Astronomers have long been fascinated by the powerful jets emanating from black holes. These jets result from gas and dust being pulled into the black hole’s gravity well, forming an accretion disk that is accelerated to velocities approaching the speed of light. While most of this material slowly accretes onto the black hole’s event horizon, some will spiral away from the poles, creating powerful jets that can be seen many light-years away.
In a recent research study, a team of astrophysicists led by Curtin University used 18 years of high-resolution radio imaging data to study the jets in the Cygnus X-1 system – the first confirmed binary system consisting of a black hole and supergiant star. The images allowed them to measure the immense power of these jets, equivalent to the output of 10,000 Suns. These findings confirm previously held theories on how black holes shape the structure of the Universe.
The team was led by Steve Prabu and James Miller-Jones, an Adjunct Associate Lecturer and a Professor with the International Center for Radio Astronomy Research (ICRAR) at Curtin University. They were joined by researchers from the Institut de Ciències del Cosmos Universitat de Barcelona (ICCUB), the University of Wisconsin-Madison, the University of Lethbridge, and the Institute of Space Science. Their paper, “A jet bent by a stellar wind in the black hole X-ray binary Cygnus X-1,” is published in the journal *Nature Astronomy*.
*Artist’s impression of the Cygnus X-1 binary system, showing how the wind of the supergiant star bends the black hole’s jets away from the star as the objects move in their orbit around one another. Credit: ICRAR*
To understand the power of the black hole jets, the team needed to observe how they are perturbed by the solar wind coming from the massive star it co-orbits with. To do this, the team combined radio data from the Very Long Baseline Array (VLBA) and the European VLBI Network (EVN), two networks of telescopes with stations across the world. These combined observations created a more complete picture of the system, a technique known as Very Long Baseline Interferometry (VLBI).
This allowed the team to measure how much the black hole’s jets are buffeted as it orbits its stellar companion, thereby yielding (for the first time) estimates of the jets’ power. In another first, their calculations also yielded estimates of the speed of the black hole jets, which were roughly 150,000 km/s (93,200 mps), or half the speed of light. These measurements allow scientists to understand how much of the energy released around black holes is likely deposited into the surrounding space, ultimately revealing how black holes shape their environments.

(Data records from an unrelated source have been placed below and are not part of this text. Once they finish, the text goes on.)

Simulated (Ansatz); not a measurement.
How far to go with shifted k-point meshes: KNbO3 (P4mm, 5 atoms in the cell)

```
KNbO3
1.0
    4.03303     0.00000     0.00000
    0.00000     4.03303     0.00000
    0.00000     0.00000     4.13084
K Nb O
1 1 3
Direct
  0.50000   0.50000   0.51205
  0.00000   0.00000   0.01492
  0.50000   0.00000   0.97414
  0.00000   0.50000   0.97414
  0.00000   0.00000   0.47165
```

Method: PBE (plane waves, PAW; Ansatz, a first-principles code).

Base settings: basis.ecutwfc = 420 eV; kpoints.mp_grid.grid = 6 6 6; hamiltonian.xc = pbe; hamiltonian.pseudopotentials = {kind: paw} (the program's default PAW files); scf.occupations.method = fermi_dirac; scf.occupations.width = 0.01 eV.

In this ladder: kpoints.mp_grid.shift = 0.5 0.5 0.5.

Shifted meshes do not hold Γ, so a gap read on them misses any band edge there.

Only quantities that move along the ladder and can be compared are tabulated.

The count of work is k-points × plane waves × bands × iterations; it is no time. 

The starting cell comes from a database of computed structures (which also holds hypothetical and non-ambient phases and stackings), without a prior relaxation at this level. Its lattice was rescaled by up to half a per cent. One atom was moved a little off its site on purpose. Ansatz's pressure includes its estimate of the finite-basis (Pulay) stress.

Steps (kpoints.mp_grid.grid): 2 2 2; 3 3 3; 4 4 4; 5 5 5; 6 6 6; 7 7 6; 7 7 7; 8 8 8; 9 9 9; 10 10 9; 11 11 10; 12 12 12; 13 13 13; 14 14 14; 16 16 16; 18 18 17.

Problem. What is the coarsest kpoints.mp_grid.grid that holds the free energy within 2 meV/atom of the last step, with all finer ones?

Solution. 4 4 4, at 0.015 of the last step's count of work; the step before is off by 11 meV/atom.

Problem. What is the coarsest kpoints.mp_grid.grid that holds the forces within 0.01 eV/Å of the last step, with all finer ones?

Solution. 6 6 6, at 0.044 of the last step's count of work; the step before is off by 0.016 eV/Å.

“A key finding from this research is that about 10 percent of the energy released as matter falls in towards the black hole is carried away by the jets,” Dr. Prabu said. “This is what scientists usually assume in large-scale simulated models of the Universe, but it has been hard to confirm by observation until now.” Prof. Miller-Jones added that previous methods could only measure the average jet power over thousands to millions of years, preventing accurate comparisons with X-ray emissions caused by infalling matter:
And because our theories suggest that the physics around black holes is very similar, we can now use this measurement to anchor our understanding of jets, whether they are from black holes 10 or 10 million times the mass of the Sun. With radio telescope projects such as the Square Kilometer Array Observatory currently under construction in Western Australia and South Africa, we expect to detect jets from black holes in millions of distant galaxies, and the anchor point provided by this new measurement will help calibrate their overall power output. Black hole jets provide an important source of feedback to the surrounding environment and are critical to understanding the evolution of galaxies.